When the petitioner made a loan of $20,000 to the McKnight Realty Co., he did not acquire the securities which were pledged as collateral; what he received was a promissory note of $20,000 and the securities remained the property of the corporation. The petitioner actually came into ownership of the securities in 1914 when there was a default on the note and the securities were bid in by the petitioner at an auction sale for an amount less than the face value of the note. Nor do we think that the auction price bid is representative of a cost of the securities which might be considered as a basis for gain or loss on their future disposition. Apparently, the corporation, and perhaps others, did not bid because they were aware of the amount of the loan for which the securities [84]*84were pledged as collateral and considered that the petitioner would protect himself on the loan to the extent of the market value of the securities. In this situation the petitioner bid only $10 and, there being no other bid, the auction sale was completed on this basis. The petitioner testified that he bid this small amount since the auctioneer’s commission was based upon the amount of the sale. Apparently, the bid price was merely an amount to cover the auctioneer’s commission and, in any event, so long as the bid price was less than the face amount of the note, there would be no occasion for the petitioner to make any new outlay of money on account of his bid other than expenses of the sale. Had there been competitive bidding and had the petitioner bid the property in for less than the face of the note, but for a substantial amount, we do not see that the situation would have been different from what we have here with only a nominal bid other than to the extent the bid price might fix the market value of the securities. Outside of a greater commission in the case of the greater bid price, the petitioner would have paid no more in one instance than in the other. Accordingly, we regard it as unsound to follow the Commissioner’s contention that there was a closed transaction in 1914 in which the petitioner sustained a loss of $19,990 — $20,000, amount of note, less $10, auction price — and we are also of the opinion that the $10 is not a cost of the securities which would serve as a starting point for the computation or gain or loss on account of their future disposition.

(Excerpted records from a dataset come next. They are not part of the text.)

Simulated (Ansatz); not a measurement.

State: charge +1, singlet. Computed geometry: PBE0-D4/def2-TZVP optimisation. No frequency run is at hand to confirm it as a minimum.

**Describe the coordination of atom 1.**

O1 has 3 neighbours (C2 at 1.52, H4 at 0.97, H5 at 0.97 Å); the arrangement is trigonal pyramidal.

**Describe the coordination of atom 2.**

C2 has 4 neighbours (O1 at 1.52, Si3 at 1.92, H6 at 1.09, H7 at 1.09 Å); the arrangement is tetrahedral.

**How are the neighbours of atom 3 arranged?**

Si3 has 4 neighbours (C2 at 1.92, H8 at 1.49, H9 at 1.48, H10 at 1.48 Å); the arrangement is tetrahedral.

We are of the opinion, however, that the market value of the securities when acquired in 1914 should be used as the starting point from which we would compute gain or loss on account of their future disposition. What that value was, we do not know, our only evidence being the statement of the petitioner that he considered them worth the face value of the note, and this we consider as insufficient, but from the fact that when the securities were put up at public auction no bids were received, other than the nominal bid of the petitioner, there is strong reason for considering that their market value was not in excess of the value of the note. And subsequent events as to their disposition tend to confirm such a conclusion. But whether there was a loss in 1914 and, if so, how much, we are not here called upon to determine, for the reason that 1914 is not before us in the consideration of a deficiency for such year. It may well be, as the petitioner points out, that this was not a closed transaction in 1914 in the sense that there was a loss of the difference between the amount loaned, $20,000, plus the amount actually paid to the auctioneer, and the market value of the securities received, for the reason that we have no evidence as to the cancellation of the note or whether the petitioner might not have recovered further [85]*85from the corporation on account of any deficiency which might then have existed, but we do not regard this as conclusive in deciding the question before us. What did happen, in so far as we are now concerned, is that in 1914 there was a realization by the petitioner on the note held by him to the extent of the securities then received. Title and unqualified ownership of the securities then came to him, property which he had not theretofore owned, and he got them not because he paid .$20,000 therefor at that time, plus the auction-bid price, but because of the rights he then had under a note which he had received in exchange for $20,000 some time prior thereto. The fair market value of the securities in 1914 would not only be the basis upon which this factor would be taken into consideration in determining the extent of the loss then realized, if any, but also would serve as the starting point or cost upon which to compute gain or loss upon their subsequent disposition. Cf. Francis Perot's Sons Malting Co., 1 B. T. A. 562.
It follows from what we have said that a loss claimed by the petitioner in 1919, on the basis of the difference between the amount of the loan and the amount realized in 1917 and 1919 upon the sale of the greater part of the securities, can not be allowed. The Commissioner not only denied the loss in 1919, but also increased income for such year in the amount of $10,115. The record shows that of the securities received in 1914, petitioner sold only the stock of the Steinway Park Realty Co. in 1919, receiving therefor $2,125, and that the realization on the bonds of the McKnight Realty Co., which the Commissioner included in taxable income for 1919, took place in 1917. The Commissioner admits error in this respect and concedes that the only amount to be taxed in 1919 on account of the sale of these securities is $2,115. Since we do not have evidence as to the fair market value in 1914 of the securities sold in 1919, we are unable .to do other than affirm the Commissioner’s action in this respect.
Reviewed by the Board.
Judgment will be entered under Rule 50.